Power Spectral Density MATLAB

Introduction to Power Spectral Density MATLAB

Power spectral density Matlab or PSD is used to show the strength of energy variations in terms of frequency.

PSD is used to detect the frequencies for stronger and weaker variations. PSD is measured in the unit (energy / frequency) or (variance / width).

It is used popularly if we want to understand the amplitudes & frequencies of signals (oscillatory) in our time series data. Using PSD, we can detect noise or unwanted vibrations and also locate the machines producing these unwanted noises.

MATLAB provides various functions to get the power spectral density, but it recommends ‘periodogram’ as the most suitable function for getting PSD. Therefore, let us discuss in detail how the periodogram function is used in MATLAB to get PSD.

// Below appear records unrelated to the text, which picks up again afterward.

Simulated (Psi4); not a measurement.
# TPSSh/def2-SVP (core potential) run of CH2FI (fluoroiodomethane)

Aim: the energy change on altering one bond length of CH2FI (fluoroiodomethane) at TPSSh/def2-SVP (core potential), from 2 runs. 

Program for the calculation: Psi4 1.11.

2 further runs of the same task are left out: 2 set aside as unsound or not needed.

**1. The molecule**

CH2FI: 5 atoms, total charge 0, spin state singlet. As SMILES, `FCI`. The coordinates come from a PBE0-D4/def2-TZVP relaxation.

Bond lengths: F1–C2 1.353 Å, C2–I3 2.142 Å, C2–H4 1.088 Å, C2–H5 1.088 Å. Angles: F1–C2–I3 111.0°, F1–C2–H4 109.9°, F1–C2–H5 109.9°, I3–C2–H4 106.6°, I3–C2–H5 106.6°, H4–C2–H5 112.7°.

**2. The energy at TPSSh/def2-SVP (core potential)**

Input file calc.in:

Function 1: Power spectral density using periodogram function

Syntax

psd = periodogram (s)

Description of periodogram function:

psd = periodogram (s) will return the power spectral density estimate of the input signal, which is found using a rectangular window. Please note that the number of points in discrete Fourier transform will be either 256 or immediate next power of 2, whichever is greater than the length of the signal.

Examples of Power Spectral Density Matlab

Let us see how the code for periodogram function to get PSD looks like in MATLAB:

Example #1

a = 0 : 499;

[Defining number of samples as 500]

s = sin (pi / 2 * a) + randn (size (a));

[creating an input wave with an angular frequency of pi/2 radian/sample]

[psd] = periodogram (s);

[Calling the periodogram function]

plot (10 * log10 (psd))

[Calling the plot function and using a logarithmic scale to get the output]

Input:

a = 0 : 499;
s = sin (pi / 2 * a) + randn (size (a));
[psd] = periodogram (s);
plot (10 * log10 (psd))

Output:

Please note that the power spectral density obtained in the above output will have a DFT length of 512 points (which is the immediate power of 2 greater than the length of the signal).

Example #2

F = 1000

[Sampling the frequency]

a = 0:1/F:1-1/F;

[Defining the sample time]

x = cos (4 * pi /200 * a) + randn (size (a));

[Creating input wave with an angular frequency of 4pi/200 radian/sample]

[psd, w] = periodogram (x, [], length (x), F);

[Calling the periodogram function]

plot (w, 10 * log10 (psd))

[Calling the plot function and using a logarithmic scale to get the output]

Input:

F = 1000
a = 0:1/F:1-1/F;
x = cos (4 * pi /200 * a) + randn (size (a));
[psd, w] = periodogram (x, [], length (x), F);
plot (w, 10 * log10 (psd))

Output:

We can also get power spectral density without using the ‘periodogram’ function.

Next, we will learn to create PSD using ‘Fourier transform.’

Syntax:

F = 600;

[Sampling the frequency]

T = 1 / F;

[Defining the sample time]

L = 3000;

[Defining the length of the signal]

a = (0 : L-1) *  T;

[Defining the time vector]

s = cos (4 * pi / 200 * a) + randn (size (a));

[Creating input wave with an angular frequency of 4pi/200 radian/sample]

Ft = fft (s);

[Calling the Fourier transform function using input signal ‘s’]

Psd = 1 / (L * F) * abs (Ft (1 : length (s) / 2+1)).^3;

[Normalizing the signal]

fre = 0 : F/L : F/2;

[Setting the frequency]

plot (fre, 10 * log10 (Psd));

[Calling the plot function and using a logarithmic scale to get the output]

Input:

F = 600;
T = 1 / F;
L = 3000;
a = (0 : L-1) *  T;
s = cos (4 * pi / 200 * a) + randn (size (a));
Ft = fft (s);
Psd = 1 / (L * F) * abs (Ft (1 : length (s) / 2+1)).^3;
fre = 0 : F/L : F/2;
plot (fre, 10 * log10 (Psd));

Output:

As we can see in the output, we have obtained the PSD using Fourier transform.

Conclusion

Power spectral density is mostly used to understand the amplitudes & frequencies of signals (oscillatory) in our time series data. MATLAB provides us with various functions like a periodogram to get PSD. Power spectral density can also be created using Fourier transform, as we learned in this article.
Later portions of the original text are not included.